Between 2005-2010 ‘Challenge Kemp’ was a regular feature of SPIN cricket magazine. Where – for some reason, always dressed as Sherlock Holmes – I would report on various challenges set for me in the cricket world.
This article was from the January 2007 issue.
Middling a fierce Warne leg break, getting cuddled by a foxy tv presenter, being awarded a Blue Peter badge- it’s all just another day at the office for Kemp.
The latest challenge requiring me to dust down the ‘stalker and get out on the road once more, sees me up at 6am (6am!) and making for the BBC Television Centre where I’ve been told I’m to appearing on tv with Mark Ramprakash. This is all I’ve been told, however, so I’m unsure as to whether I should be bringing along my cricket whites or my leotard and dancing shoes. It does occur to me though, as I sit shivering, waiting for my bus, that I bet this isn’t the way Ramps will be turning up for our tv special.

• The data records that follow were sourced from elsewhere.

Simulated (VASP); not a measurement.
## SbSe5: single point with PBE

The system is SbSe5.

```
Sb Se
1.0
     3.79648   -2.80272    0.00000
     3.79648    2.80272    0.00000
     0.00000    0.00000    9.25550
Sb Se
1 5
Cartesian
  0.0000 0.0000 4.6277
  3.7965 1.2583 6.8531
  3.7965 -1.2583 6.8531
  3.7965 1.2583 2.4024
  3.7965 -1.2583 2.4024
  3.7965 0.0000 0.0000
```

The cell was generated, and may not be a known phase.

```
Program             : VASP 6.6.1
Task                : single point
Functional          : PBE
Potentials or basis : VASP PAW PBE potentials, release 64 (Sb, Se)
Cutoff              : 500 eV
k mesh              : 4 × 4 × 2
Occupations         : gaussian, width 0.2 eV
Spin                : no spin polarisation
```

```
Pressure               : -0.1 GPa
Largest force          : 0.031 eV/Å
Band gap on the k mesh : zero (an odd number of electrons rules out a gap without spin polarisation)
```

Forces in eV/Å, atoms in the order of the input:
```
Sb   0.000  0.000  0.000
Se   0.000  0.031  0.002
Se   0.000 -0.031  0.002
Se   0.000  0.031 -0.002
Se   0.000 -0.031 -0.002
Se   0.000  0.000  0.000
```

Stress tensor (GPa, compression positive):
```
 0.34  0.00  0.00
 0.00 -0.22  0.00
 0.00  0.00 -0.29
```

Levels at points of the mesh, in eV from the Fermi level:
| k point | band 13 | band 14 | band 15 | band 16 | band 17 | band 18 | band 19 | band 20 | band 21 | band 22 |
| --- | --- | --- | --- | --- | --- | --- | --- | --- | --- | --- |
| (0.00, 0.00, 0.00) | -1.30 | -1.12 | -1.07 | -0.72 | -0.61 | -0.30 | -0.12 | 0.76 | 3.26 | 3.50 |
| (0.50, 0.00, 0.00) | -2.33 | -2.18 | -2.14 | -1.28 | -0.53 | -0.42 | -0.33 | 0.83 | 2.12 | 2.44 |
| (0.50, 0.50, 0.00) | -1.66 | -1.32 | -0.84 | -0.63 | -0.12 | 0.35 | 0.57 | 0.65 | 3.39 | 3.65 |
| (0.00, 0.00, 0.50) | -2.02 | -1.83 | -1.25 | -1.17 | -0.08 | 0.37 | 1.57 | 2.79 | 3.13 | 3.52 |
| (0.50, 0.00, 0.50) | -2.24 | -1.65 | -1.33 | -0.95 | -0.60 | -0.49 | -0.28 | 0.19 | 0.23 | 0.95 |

When I finally arrive, I’m ushered into a huge, drafty studio and it is here the penny starts to drop about just what kind of programme we’re going to be appearing on. Surrounded by glued together yoghurt pots, a big shoe totaliser telling how much money has been been raised for Africa and two excitable golden labradors bounding all over the set, I begin to realise it’s not going to be Newsnight. Still, a cricket special on Blue Peter is as good a start to the Kemp’s television career as any.
The place is already a hive of activity, even now at crazy o’clock in the morning, and there, working away on their pride and joy in the centre of the studio, are Henry and Matt Prior- the brains behind Merlyn. Now THIS was worth getting up for…
Merlyn, the only bowling machine in the world that can perfectly imitate any bowler and any bowling style, can pretty confidently lay claim to much of the success of England’s Ashes 2005 win.
It was the relentless practice by every English batsman against Merlyn on “Warne mode” that helped them cope with the malevolent genius of the man himself (Troy Cooley opined that without Merlyn, Warne’s 40 wicket haul would have been more like 60).
All the England stars love Merlyn- Alastair Cook tenderly calls it “she”. They’ve all signed the side of the machine with thanks for all the help it’s given them and there’s even a huge red cherry mark on it where Flintoff briefly got the better of the Merlyn with a thumped straight drive, but, and this is the mad part, it’s been left at home this winter.
With England’s problems with the bat this time round, particularly against Warne it seems very short sighted of the England management not to take their secret weapon out to Australia. Still, their loss is Kemp and Ramprakash’s gain as we’re both to have a go facing it…
I suspect one of us may have more luck at this than the other, still when have I been one to turn down the chance to humiliate myself?
Before all that though, there’s the waiting. And more waiting. And more. It’s unbelievable how long everything takes to set up. Cameras need to be heaved into place, lighting needs to be changed, presenters fluff their lines and more than once the director stops everything to bellow at some fool in a deerstalker who keeps wandering into the shot…
Eventually we’re ready and a huge cricket net is pulled out in the studio. The Blue Peter presenters run about in over sized cricket sweaters, chasing balls and yelping about how “amazing” it all is. A rictus grinned Mark Ramprakash stands in the middle of this insane tornado of chirpiness trying not to look as if he’d rather be anywhere else right now.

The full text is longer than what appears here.